He chose Champion and for his efforts earned his first trip to the Oscar Sweepstakes. He lost the big prize to Broderick Crawford for All the Kings Men. But from then on in Kirk Douglas was taken seriously as an actor. Douglas was also determined to break free of studio contracts and chart his own career. Some actors can and some are terrible judges of screen property. Kirk Douglas has always been in the first category.
The story involved two brothers, Kirk Douglas and Arthur Kennedy, who when we first meet them are bumming their way across the country to take possession of a diner that was sold to them bogusly. To earn some eating money, Kirk had gone the distance in a four round preliminary fight and came to the attention of fight manager Paul Stewart. Now dead broke, Douglas turns to Stewart who takes him on as a prize fighter, for real.
Douglas can't forget those days in the hobo jungle and is willing to do anything, use anybody to rise to the top of his profession. His role is a complex one, he's ruthless and tough, but he also has to have enough charm to fool the three women who enter his life, Ruth Roman, Marilyn Maxwell, and Lola Albright.
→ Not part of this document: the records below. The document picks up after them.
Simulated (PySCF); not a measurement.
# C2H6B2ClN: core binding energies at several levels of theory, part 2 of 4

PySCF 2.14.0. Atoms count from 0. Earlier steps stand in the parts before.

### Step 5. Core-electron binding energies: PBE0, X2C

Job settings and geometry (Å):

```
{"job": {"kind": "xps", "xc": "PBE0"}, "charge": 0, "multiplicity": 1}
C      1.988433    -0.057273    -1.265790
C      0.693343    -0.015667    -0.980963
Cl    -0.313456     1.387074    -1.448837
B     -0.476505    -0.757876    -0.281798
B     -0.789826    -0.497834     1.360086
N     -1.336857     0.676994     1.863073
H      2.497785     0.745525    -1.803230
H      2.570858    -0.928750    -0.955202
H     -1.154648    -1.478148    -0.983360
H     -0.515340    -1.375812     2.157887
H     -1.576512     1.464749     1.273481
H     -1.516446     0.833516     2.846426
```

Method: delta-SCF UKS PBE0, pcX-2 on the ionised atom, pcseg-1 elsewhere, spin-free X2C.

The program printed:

Arthur Kennedy got an Oscar nomination in the Supporting Actor category as Douglas's brother and conscience. Paul Stewart is every inch the wise professional fight manager who steps out of his league when Douglas gets into the big money in the fight game.
There's not a moviegoer who's ever seen Champion who will forget the primeval look on Kirk Douglas's face in the climatic fight scene in defense of his championship as he gets back up from the last of several knockdowns. Like something out of a Hammer horror picture, it's that frightening. You won't forget it either.